Most investors know that to optimize the expected value and risk of their financial portfolio they need the right mix of domestic and international stocks, bonds and cash. Many game companies, however, fail to heed the core principals of diversification when building their portfolios and deciding what projects to green light. Ironically, very successful companies often amplify this mistake by replicating (i.e. cloning) their hit.
Mistake 1: Copying your hit
The most common mistake successful game companies make is re-skinning or cloning their biggest game. The logic behind this decision is that it is quite difficult to create a hit game so copy what you know. Most frequently, however, the clone fails to reach expectations and the company is left relying on the original hit.
The flaw in this strategy, leading to a negative result, is that the new product appeals to users who are already highly engaged with your company. Since the existing product is a success, players are not looking for an alternative. They already love what they have, why give them the same thing in a different wrapper. I recently wrote about how challenging it is to steal VIP customers from a competitor because they already love the product, it is just as difficult to steal them from yourself.
In the social casino space, you often see this mistake by companies that have a hit slots product, just change the feel of the casino, keep the same slots, and then the new product does not perform as well as the original.
Mistake 2: Appealing to the exact same market
If you base your new product on one of your existing products, you will appeal to the same customers. By appealing to the same users, you are not expanding your potential market but can only increase your share of wallet.
Again, using the social casino space as an example, there are different types of slots players. If your existing game is appealing to players who enjoy land based casinos, rather than creating another product for this target market you can build off of your success by creating a product that appeals to recreational online-only players. Thus, you can still monetize the land-based players with your core product, and increase monetization by improving that game, but you open up a new market.
Mistake 3: You are not creating a blue ocean opportunity
The core of the issue in creating a copy of an existing product is you are not creating a blue ocean opportunity, that is moving to a market space where the competition is not relevant. I have written frequently about Blue Ocean strategy, and rather than repeat it the key is that you have a higher ROI by pursuing a blue ocean strategy than competing in a red (bloody competitive) market.
Blue Ocean strategy is incompatible with cloning your existing product because a new product needs to fulfill four criteria to create a blue ocean:
- Raise. You need to raise some of the elements of value you are currently competing on.
- Eliminate. You need to eliminate some features or aspects that you compete on.
- Add. You must add new features or attributes that other products do not have.
- Reduce. You have to reduce some of the features that the industry relies on.
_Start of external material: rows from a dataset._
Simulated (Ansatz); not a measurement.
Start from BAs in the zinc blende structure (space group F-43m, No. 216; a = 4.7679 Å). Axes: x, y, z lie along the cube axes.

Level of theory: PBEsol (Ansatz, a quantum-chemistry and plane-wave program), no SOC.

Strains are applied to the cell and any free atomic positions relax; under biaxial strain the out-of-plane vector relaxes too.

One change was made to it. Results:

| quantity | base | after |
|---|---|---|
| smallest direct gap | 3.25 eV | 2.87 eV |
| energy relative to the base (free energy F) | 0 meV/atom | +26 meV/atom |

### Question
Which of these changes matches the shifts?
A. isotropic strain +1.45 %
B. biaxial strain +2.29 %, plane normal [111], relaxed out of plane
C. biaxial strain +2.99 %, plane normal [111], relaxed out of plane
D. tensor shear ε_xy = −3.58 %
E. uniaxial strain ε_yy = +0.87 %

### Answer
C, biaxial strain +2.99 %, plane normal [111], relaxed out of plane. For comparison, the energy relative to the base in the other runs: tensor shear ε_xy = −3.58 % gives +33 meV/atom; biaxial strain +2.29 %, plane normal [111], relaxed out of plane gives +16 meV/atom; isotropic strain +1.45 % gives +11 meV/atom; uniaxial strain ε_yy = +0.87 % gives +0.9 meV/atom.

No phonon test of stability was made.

By definition, if you are copying an existing product you are not doing any, let alone all, of these changes needed to move into a space where the competition is non-existent.
Mistake 4: No new VIPs
VIPs are the lifeblood of a successful mobile game. Less than one percent of players normally drive over 80 percent of revenue, thus it is critical to have a strong VIP base for a game to be successful. When you re-skin or clone an existing game, it becomes virtually impossible to build a strong new VIP base. Your existing VIPs already love the old product, hence why they are VIPs, so they have no reason to move (and you probably have no benefit in moving them). New customers were already exposed to the same mechanics in the existing product and chose not to become VIPs, thus it is very unlikely the new product will generate a different reaction.
What you should do
The easy part of the game industry is recommending what not to do, the challenge is how do you grow your product base. There are many different ways to run a good green light process, assess market conditions, etc., and that is not the purpose of this post (please see my post on how to create a mobile gaming hit). Instead, I recommend you build out a strong green light process that looks at the market, the competition, your strengths and gaps in the market and build your product strategy from there. If you already have a hit product, rather than start from scratch, see how you can leverage key elements of that product to expand into a different segment of the market or create an entirely new space.
- While it is tempting to try to replicate your successful product by re-skinning or cloning it, such a strategy is likely to fail as it will not expand your market.
- Cloning a product is the inverse of pursuing a Blue Ocean strategy (which requires focusing on four core elements: Eliminate, Raise, Add, Reduce), and Blue Ocean generates a higher long-term ROI that traditional strategy.
- If you have a hit, rather than start from scratch see how you can leverage key elements of that product to expand into a different segment of the market or create an entirely new space.